Night walks
Crisp night air and the clouds breaking to reveal the moon. A warm coat and stout shoes, and it would be a fine night for walking on the moor. No torch would be necessary and no person would be met.
Such walks were the stuff of the final year at school, more than forty years ago, now. Leaving at night time meant avoiding the obvious route. It would have brought one out onto the front drive and would have meant passing the office and numerous windows, through any of which one might have been spotted. The internal route meant heading directly towards danger, walking the corridor towards the staff quarters, before cutting left to the junior house and out a door into a yard where even on moonlit nights there would be shadows and darkness. Joining the lane beyond the main buildings meant only passing a couple of teachers’ bungalows before the road was shrouded by dense rhododendrons.
Winding through the trees, passing stone hut circles that marked the site of a bronze age village and a deep pond that once supplied fish to the big house; an anonymous five barred gate marked the end of the grounds. Once over the gate, the road led onto open moorland. Not once in all the times the journey was made did a vehicle pass; had there been a car, there would have been no place to hide. The walk would end always at a grave where a bridlepath crossed the road – the last resting place of Mary Jay, a 19th century suicide. Sitting on the grass bank, we would watch the night sky, the stars and the moon.
Our excursions had none of the crime-filled darkness of those of Florian Kilderry, the central character of William Trevor’s Love and Summer. As a teenager, Kilderry confides to his Italian cousin that night walks had been part of his school life:
‘Meraviglioso!’ she cried when he confided that on darkening winter evenings he had stolen out of his one-time boarding-school to follow people on the streets, making of each shadowy presence what he wished it to be. Hunched within themselves, his quarries hurried from their crimes, the pickpocket with his wallets and his purses, the bank clerk with embezzlement’s gain kept safe beneath his clothes, the simple thief, the silent burglar. Sinister at dark hall doors, they took out latchkeys behind, curtains drawn, a light went on. The blackmailer wrote his letters, the shoplifter cooked his purloined supper. Saviour of desperate girls, a nurse wiped clean her instruments. A dealer packaged dreams, a killer washed his hands. ‘Magnifico!’ Isabella cried.

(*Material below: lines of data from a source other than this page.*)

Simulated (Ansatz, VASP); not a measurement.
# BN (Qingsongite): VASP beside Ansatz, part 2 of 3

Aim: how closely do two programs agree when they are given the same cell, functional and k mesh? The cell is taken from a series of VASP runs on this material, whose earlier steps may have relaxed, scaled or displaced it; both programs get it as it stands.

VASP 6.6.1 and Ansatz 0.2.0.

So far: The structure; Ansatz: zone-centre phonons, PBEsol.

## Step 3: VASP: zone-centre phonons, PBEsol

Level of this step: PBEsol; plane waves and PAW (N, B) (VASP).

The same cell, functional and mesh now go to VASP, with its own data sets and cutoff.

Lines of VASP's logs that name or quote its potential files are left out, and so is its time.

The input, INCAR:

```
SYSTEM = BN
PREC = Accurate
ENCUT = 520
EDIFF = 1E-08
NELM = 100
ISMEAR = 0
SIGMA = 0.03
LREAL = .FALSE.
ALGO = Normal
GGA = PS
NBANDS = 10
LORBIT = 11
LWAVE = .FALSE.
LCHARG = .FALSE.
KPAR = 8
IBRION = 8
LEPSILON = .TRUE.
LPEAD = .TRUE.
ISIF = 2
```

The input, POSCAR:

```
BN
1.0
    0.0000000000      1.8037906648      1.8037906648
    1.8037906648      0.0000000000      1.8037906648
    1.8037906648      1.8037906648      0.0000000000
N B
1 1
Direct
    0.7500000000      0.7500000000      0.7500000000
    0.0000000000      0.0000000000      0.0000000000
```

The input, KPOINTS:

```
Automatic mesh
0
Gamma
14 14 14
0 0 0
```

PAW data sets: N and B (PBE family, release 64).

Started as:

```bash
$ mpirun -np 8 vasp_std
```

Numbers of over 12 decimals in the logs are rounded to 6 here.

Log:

Kilderry’s experience would have been a delight. In deep isolation, there was not a soul we might have followed. The vast moorland around presented nothing more dangerous than tales of ghosts and the wintertime threat of dying of exposure. The walks were generally without a point, sometimes there would be cans of Woodpecker cider, mostly it was a case of just going out to walk in silence. Every conversation there might have been had been rehearsed many times before.
Perhaps the motivation for walking an obscure Dartmoor road was similar to that of Kilderry, to break the rules, to defy convention, to assert independence. Perhaps there was some deep existential seeking after an authenticity, more likely had we been asked, we would have had no idea why. It had its own meaning, purpose even, beyond a sixteen year old imagination. Crisp air and broken clouds still have an evocative power.